Winter is also a good time to let the creative fields lay fallow. My plan is to read and write in equal measure. There is another book to write on the horizon, that much I know. But there is also a good deal of reading to be done in order to complete it. For Advent, I finished Revelations of Divine Love by Dame Julian of Norwich, a tour de force of mystical experiences and reflection upon them by a 12th Century Anchoress (and saint, most likely), of the “epistemology of realized eschatology,” or the utter certainty that in the (ultimate) end, as Julian says, “All shall be well, and all shall be well, and all manner of thing shall be well.” Her words, spoken as a divine dialogue with Christ, are both comforting and challenging. They pierce and warm the heart in equal measure.

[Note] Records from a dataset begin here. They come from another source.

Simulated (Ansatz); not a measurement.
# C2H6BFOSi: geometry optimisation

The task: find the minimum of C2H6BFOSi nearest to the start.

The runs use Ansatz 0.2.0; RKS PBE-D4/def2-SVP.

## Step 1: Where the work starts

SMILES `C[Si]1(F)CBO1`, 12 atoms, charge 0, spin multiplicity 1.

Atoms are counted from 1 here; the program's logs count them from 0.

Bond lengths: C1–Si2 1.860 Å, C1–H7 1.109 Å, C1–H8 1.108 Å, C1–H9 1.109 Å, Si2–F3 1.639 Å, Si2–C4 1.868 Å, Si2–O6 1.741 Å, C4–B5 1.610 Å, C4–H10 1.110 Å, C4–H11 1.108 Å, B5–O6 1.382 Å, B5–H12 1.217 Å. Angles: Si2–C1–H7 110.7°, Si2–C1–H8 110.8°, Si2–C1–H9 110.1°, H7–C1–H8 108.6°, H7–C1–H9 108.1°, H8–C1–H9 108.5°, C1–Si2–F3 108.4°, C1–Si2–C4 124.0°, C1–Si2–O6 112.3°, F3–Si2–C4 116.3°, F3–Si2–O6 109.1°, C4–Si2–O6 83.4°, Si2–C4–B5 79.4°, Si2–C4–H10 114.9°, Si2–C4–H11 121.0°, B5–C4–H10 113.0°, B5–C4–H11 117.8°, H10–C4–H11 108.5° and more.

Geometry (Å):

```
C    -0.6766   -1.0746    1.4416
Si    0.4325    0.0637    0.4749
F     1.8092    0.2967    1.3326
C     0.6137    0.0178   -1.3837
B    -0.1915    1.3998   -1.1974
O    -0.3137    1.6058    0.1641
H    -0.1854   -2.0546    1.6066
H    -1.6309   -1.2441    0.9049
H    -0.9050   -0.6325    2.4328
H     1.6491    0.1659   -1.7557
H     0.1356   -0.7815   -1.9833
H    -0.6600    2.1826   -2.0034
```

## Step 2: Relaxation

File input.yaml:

Additionally, I’ve found The Reed of God by English mystic and writer Caryll Houselander to be a wonderful slow burning meditation upon Mary, and the call for all of us to become like Mary, a little theotokos or “God-bearer” in the ordinary circumstances of our own lives. Houselander writes with the subtle, elegant conviction of one who has, for a brief glimmering moment, seen “that God may be all in all.” Again, a realized eschatology and anthropology wrapped in Marian spirituality. Perfect for the season.

Finally, I’ve begun the formidable tome The Enchantments of Mammon: How Capitalism Became the Religion of Modernity by Eugene McCarraher. It is absolutely captivating from the first sentence of the prologue: “Once upon a time, the world was enchanted.” In the next seven hundred pages, I assume McCarraher will trace the story of how this enchanted world became not disenchanted but “misenchanted” by modernity’s essential religion of the market: “The world can never be disenchanted, not because our emotional or political or cultural needs compel us to find enchantments – that they do – but because the world itself, as [Gerard Manley] Hopkins realized, is charged with the grandeur of God…the earth is a sacramental place, mediating the presence and power of God, revelatory of the superabundant love of divinity… In Christian theology, another way to say that the world is “enchanted” is to say that it is sacramental” (pg. 11). Incarnation is everywhere, indeed.

Whatever springs this spring from these readings will no doubt creatively reflect these sacramental, mystical seeds I am sowing. I look forward to adventure of writing and how it will no doubt unfold in unexpected and interesting ways.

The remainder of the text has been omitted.